Walk into any small market in Tirunelveli, Tuticorin, Madurai, or rural Coimbatore at the end of the month and you will see them, well-dressed men with a small notebook, collecting cash from shopkeepers, hawkers, women running small businesses. No paperwork, no PAN, no bureau. Just a number scribbled next to a name.
This is kandhu vatti - Tamil Nadu's parallel credit economy, run by private financiers who lend cash at 5%, 10%, sometimes 20% per month. For a hawker with no bank access and no salary slip, kandhu vatti has been the only credit available. For families in distress, it has been the loan you take when no one else will lend.
It is also the loan that has put more Tamil Nadu households on the edge than any other single source.
How kandhu vatti actually works
The mechanics are deceptively simple.
Loan amount: usually ₹5,000 to ₹2 lakh.
Tenure: open-ended.
Interest: 5% to 20% per month (i.e. 60% to 240% per year).
Collateral: post-dated cheques, a blank signed promissory note, sometimes the original deeds of a small property or vehicle.
Repayment: daily, weekly, or monthly cash pickup at your shop or home.
Penalties: if you miss one collection, the agent waits at your shop, talks to your customers, sometimes follows you home.
What makes it dangerous isn't the rate- it's the structure. You almost always end up paying only the interest, and the principal never moves. A ₹50,000 loan at 10% a month becomes ₹5,000 in monthly interest, and three years later the family has paid ₹1.8 lakh in interest with the original ₹50,000 still outstanding.
What the law now says (since 9 June 2025)
For decades, kandhu vatti operated in a legal grey zone, technically illegal under the Tamil Nadu Money Lenders Act and Pawn Brokers Act, but rarely prosecuted.

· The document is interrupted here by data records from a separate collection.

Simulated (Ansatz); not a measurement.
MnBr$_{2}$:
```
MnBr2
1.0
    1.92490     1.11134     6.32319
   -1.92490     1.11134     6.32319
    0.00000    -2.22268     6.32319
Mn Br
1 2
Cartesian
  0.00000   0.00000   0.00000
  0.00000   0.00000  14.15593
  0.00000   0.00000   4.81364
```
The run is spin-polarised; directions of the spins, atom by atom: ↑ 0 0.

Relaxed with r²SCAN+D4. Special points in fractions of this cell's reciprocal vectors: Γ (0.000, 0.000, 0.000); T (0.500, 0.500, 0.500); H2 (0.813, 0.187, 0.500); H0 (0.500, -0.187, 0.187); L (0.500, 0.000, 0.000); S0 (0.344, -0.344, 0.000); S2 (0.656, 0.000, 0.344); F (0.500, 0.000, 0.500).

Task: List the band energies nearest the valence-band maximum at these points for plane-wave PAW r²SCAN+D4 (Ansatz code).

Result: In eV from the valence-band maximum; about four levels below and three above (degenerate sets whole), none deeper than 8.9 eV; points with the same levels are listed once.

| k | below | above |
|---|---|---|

That changed in 2025. The Tamil Nadu Money Lending Entities (Prevention of Coercive Actions) Act, 2025 - Act 40 of 2025, in force from 9 June 2025, created a hard offence with teeth.
Operating without registration with the State authority: imprisonment up to 3 years and fine up to ₹1 lakh.
Coercive recovery: persistent follow-up, late-night calls, intimidation of family members, public shaming — independently punishable.
First FIRs registered in mid-2025 in Villupuram and other districts.
Where harassment by an unregistered lender contributes to a borrower's suicide, Section 108 of the Bharatiya Nyaya Sanhita, 2023 kicks in imprisonment up to 10 years for abetment of suicide.
The Act does not cover RBI-regulated banks, NBFCs, or registered MFIs, those are covered by the RBI Fair Practices Code. It targets the unregistered private financier specifically.
What this means if you've borrowed from one
The leverage has shifted. You are no longer the one without options.
1. You owe the principal. You do not owe the interest above the State's legal cap. Tamil Nadu's Money Lenders Act caps interest at much lower levels than kandhu vatti charges. Any interest above the cap is legally unrecoverable. Document what you have paid. In most cases, families have already overpaid the principal.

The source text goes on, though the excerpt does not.